Thursday, June 9, 2016

1. And Done.

I carried my cell phone in the back pocket of my jeans today--like the kids--in order to live tweet through my last day of work. Until I realized it wasn't. So I just used it to note all the things I'm not going to miss about teaching high school:

I'll never sit at the light at Euclid and 11th street--whether on my bike or in the truck--at 7:10a.m. watching mothers on their cell phones, waiting for the light to change, oblivious to the kids and skateboards and bikes around them, oblivious to the horrible example they're setting for the teen they're taking to school who will be driving soon.

I'll never endure another Back-to-School night.

I'll never again sit in my room alone after school grading essays during finals week while all my colleagues and friends in the art and voc ed department run off gleefully to have lunch together.

I'll never have to try to carefully compose a "professional" response to a parent's rude and accusatory email.

The list goes on.

People have been telling me for days that I can now "sleep in!" but the truth is, I'm an early riser and will continue to be so in retirement (just not at 4:00a.m., which has been the case for the past fifteen years).

I realized this morning that really, this isn't my last day of "work." That day happened a long, long time ago, and I'll never be able to put my finger on which one it was, but after years of teaching, it just ceased to feel like work. The campus was a place I went to every week day to hang out with teenagers, share some insights into literature, provide guidance and support where needed, and do some paperwork. In exchange for that, I received a paycheck once a month, and I never stopped being amazed and grateful when I did.
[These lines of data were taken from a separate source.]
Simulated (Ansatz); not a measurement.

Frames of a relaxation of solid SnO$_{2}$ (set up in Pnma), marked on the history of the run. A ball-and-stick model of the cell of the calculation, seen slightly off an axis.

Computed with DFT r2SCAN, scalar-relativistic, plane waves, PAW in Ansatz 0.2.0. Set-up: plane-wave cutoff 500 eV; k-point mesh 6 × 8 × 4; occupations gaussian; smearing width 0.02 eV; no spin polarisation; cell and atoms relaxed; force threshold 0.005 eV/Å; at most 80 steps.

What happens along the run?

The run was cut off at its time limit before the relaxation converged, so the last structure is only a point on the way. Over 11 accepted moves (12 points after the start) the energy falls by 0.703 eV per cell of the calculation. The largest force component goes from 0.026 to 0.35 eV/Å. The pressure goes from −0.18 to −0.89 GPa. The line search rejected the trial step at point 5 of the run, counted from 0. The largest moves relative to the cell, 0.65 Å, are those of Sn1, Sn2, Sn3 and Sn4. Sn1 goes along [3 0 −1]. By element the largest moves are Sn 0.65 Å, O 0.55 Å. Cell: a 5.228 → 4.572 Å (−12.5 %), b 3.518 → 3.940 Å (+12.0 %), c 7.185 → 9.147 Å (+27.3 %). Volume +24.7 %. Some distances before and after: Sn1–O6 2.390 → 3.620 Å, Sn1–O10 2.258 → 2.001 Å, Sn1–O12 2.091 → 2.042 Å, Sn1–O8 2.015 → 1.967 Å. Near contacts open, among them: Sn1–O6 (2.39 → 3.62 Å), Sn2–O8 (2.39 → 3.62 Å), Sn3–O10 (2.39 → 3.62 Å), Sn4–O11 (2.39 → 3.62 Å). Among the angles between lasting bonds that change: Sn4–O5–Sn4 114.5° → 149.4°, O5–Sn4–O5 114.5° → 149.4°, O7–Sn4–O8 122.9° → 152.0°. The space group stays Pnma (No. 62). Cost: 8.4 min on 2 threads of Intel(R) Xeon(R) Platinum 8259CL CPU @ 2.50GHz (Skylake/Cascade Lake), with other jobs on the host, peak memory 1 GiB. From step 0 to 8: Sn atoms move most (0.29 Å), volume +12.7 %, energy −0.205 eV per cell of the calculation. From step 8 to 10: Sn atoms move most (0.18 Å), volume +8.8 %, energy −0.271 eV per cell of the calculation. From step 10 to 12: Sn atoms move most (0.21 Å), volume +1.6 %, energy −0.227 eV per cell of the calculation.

So there was no big sigh of relief when the final bell rang today, no celebratory shout of "Woo hooooo!" emanating from my portable classroom. In fact, my room was so instantly flooded with kids coming by to wish me well, it hardly seemed like an end to anything. Just more of the same good stuff I've been privileged to experience for the last twenty-seven years.

1 comment:

  1. I'm going to miss you. Not at 4:00 AM. I can't imagine. My natural clock wakes me around 11:00 and I get sleepy at 2:00. I blame it on being stationed in Taiwan and Japan as a kid.